You are the heroic protector of the settlement of Grimmund, a small community in the depths of the Forest of Night. With sword, bow, and lore learned from valued allies, you do what you can to keep the place safe, and have been honoured for your efforts with a place on the Grimmund Council. One day, you are awoken from strange and troubling dreams and called to an emergency meeting of the Council. Matters have been troubled of late: monsters stalk the woods and the elf-paths have closed, cutting Grimmund off from their dwarven allies at Sardath. An adventurer, one Morn Preeler, has just arrived with news – hence the hastily-assembled Council meeting. Preeler declares that the Forest itself is making war on Grimmund, and the startled Councillors begin making plans to take the fight to the forest.

You, however, are not so sure. You’ve always been acutely aware that the Forest has its perils – but also that the Forest is the basis of the livelihoods the folk of Grimmund eke out in its shadow. Its dangers must be resisted, but to burn out the forest would be to weaken the town gravely – possibly fatally. On top of that, your unquiet dreams have left you convinced that some other dark force is at work. When you express your doubts, Morn offers to take you to one side to better explain his discoveries to you and talk you around. Once you two are in private, Morn swiftly declares that he is not Morn – but an impostor who has stolen his form, and who now intends to slay and replace you!

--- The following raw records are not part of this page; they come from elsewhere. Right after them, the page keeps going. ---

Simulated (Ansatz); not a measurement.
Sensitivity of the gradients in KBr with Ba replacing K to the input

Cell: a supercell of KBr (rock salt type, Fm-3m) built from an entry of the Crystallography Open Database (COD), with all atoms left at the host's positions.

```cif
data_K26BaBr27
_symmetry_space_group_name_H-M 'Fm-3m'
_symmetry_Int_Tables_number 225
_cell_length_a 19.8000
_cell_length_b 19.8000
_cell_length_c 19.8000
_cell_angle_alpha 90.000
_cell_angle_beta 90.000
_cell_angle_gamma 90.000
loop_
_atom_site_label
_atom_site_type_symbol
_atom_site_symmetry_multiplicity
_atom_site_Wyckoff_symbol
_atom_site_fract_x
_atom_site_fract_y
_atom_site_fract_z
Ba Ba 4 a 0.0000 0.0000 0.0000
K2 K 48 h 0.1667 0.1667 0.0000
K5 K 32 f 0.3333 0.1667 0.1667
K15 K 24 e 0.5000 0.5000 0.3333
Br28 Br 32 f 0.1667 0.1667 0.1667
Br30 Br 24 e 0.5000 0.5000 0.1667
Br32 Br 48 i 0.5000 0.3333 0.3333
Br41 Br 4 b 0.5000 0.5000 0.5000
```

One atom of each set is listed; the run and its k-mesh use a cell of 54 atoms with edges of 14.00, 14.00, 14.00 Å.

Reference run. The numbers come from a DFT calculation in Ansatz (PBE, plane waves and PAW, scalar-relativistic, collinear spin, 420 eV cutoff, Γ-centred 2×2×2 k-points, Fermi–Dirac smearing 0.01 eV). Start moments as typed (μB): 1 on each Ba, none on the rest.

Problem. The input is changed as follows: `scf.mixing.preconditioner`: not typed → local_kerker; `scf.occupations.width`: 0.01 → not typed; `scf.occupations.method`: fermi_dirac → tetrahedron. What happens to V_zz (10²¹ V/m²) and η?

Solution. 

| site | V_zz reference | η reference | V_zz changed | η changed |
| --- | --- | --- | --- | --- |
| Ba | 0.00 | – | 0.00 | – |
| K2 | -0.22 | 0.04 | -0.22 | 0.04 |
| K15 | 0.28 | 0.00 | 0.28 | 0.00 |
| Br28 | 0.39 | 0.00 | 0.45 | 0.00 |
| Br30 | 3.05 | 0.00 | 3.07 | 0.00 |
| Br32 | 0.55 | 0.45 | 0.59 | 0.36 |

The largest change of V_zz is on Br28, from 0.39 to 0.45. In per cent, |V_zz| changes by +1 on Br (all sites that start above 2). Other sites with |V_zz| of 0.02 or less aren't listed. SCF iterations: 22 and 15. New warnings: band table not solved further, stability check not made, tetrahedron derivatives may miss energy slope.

Siege of Sardath is the sole Fighting Fantasy book by the mysterious Keith P. Phillips, who so far as I can tell never wrote any other gamebook material and seems to have been a complete unknown. This puts you in the position of not really knowing what to expect – though goodness knows that siege narratives and “track down the big bad” stories are a well-worn default in the series. Indeed, the return to Allansia and more classic fantasy tropes after a run of weird, outlandish, and horror-tinged gamebooks gives this something of a back-to-basics air. Let’s see how that shakes out.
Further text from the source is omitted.